I’m teaching topology for the first time this semester, so I’ve been poking around the blogosphere for ideas of different ways to explain some of the ideas in this class to my students.

Luckily, right before I started the semester, I ran across this post on College Math Teaching: Bad notation drove me nuts….(and still does). Quick, what’s the area of a circle? πr^{2}. What’s the fundamental group of the circle? ℤ. Those aren’t the same circles. The circle with fundamental group ℤ has area 0. It’s the *boundary* of the circle with area πr^{2}. Unlike the author of College Math Teaching, I wasn’t confused about the circle when I first saw it in topology, and it never occurred to me that that particular example of sloppy nomenclature could be a stumbling block for my students. I think that reading that post has helped me be more thoughtful and careful about notation and terminology when I’m teaching this class.

Another post that has shaped my thinking about teaching upper-level undergraduate classes is a guest post on the AMS math education blog: Mathematics professors and mathematics majors’ expectations of lectures in advanced mathematics. The short version: those expectations are different. For example, I (and apparently many other math teachers) think that leaving some details of proofs to students can be a good way for them to solidify their understanding of a proof in class. After reading that post, I’ve decided to include more of those details in classes if I think they’re important, and if I want students to fill in details on their own, I am having them do it in class or on homework.

I’m teaching algebraic topology, and the author of College Math Teaching is teaching point-set topology, so there aren’t a lot of posts directly about the material I’m teaching, but I’m enjoying a feeling of camaraderie when I read their posts about their class this semester. My students are fairly experienced proof writers at this point, but the author’s students are not. I can’t imagine trying to teach some of these concepts at the same time as teaching proofs writing! On a companion blog, there are course notes for the author’s class. I could probably use some brushing up on the separation axioms. I’ve been interested in counterexamples in topology recently because I wrote about the π-Base, an online version of the classic Steen and Seebach book. College Math Teaching has nice posts about two interesting counterexamples, the Alexandroff Square and the Topologists’ Sine Curve.

I’ve also found Math ∩ Programming, Jeremy Kun’s blog, to be valuable for my teaching. I read over his post about the fundamental group at the beginning of the semester when I was starting to teach it. I’m doing a lot of my teaching from Munkres, which can be a bit too formal at the expense of intuition, so seeing an explanation that is a little more idea-focused is helpful. Kun is a very good math writer, and I’m sure his primers would be useful for students and teachers of other subjects as well. There’s plenty more to enjoy in his blog, and I can’t help but point you to his guest post on Baking and Math. After all, torus knot baklava is much tastier than programming. (Sorry, programmers. I’m never going to be as interested in programming as I am in pastry.)
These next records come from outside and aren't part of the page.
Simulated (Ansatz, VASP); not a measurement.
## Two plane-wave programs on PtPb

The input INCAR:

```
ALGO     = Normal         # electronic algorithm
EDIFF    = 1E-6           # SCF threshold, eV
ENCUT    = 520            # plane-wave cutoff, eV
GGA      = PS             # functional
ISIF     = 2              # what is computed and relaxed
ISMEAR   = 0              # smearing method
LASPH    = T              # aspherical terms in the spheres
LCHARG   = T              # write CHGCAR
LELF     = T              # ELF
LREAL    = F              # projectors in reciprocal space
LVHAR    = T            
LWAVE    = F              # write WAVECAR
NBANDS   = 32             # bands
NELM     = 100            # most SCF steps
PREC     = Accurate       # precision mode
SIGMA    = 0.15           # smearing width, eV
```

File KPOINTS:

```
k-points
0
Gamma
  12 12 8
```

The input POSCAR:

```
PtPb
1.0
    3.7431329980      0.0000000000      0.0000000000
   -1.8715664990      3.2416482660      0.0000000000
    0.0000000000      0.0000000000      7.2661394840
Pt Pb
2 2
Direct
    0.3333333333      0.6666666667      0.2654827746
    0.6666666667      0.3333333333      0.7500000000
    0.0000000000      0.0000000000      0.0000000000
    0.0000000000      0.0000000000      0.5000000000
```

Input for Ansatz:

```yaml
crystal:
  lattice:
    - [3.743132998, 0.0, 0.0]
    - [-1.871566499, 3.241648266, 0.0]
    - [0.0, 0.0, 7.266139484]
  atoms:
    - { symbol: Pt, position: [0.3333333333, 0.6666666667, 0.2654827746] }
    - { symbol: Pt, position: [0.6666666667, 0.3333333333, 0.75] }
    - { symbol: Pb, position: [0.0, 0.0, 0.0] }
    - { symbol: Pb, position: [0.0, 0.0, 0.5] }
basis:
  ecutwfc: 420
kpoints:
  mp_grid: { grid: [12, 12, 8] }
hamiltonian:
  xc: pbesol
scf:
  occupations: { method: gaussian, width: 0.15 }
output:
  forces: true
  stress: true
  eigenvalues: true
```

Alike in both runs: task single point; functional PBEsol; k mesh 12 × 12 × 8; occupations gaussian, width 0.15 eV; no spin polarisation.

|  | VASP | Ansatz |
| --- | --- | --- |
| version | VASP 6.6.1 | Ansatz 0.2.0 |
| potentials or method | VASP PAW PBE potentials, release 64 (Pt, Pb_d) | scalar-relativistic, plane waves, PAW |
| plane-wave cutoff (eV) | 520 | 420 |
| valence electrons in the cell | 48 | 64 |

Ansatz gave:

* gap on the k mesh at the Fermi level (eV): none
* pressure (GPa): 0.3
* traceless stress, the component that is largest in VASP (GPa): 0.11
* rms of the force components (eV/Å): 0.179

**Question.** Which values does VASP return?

I recently ran across The Geometric Viewpoint, a blog about geometry and topology aimed at undergraduates and written by Colby College faculty and students. I thought about having some writing assignments in my topology class and ultimately decided against it, but maybe reading the student posts will make me think about it more for next time.

There are a few defunct or rarely updated blogs I’ve found useful. Sketches of Topology has some interesting topology constructions with great illustrations. Dan Ma’s Topology Blog has accessible posts about point-set topology. I haven’t seen much about undergraduate algebraic topology in the blogosphere, though.

Any other recommendations for topology blogs that focus on undergraduate topology?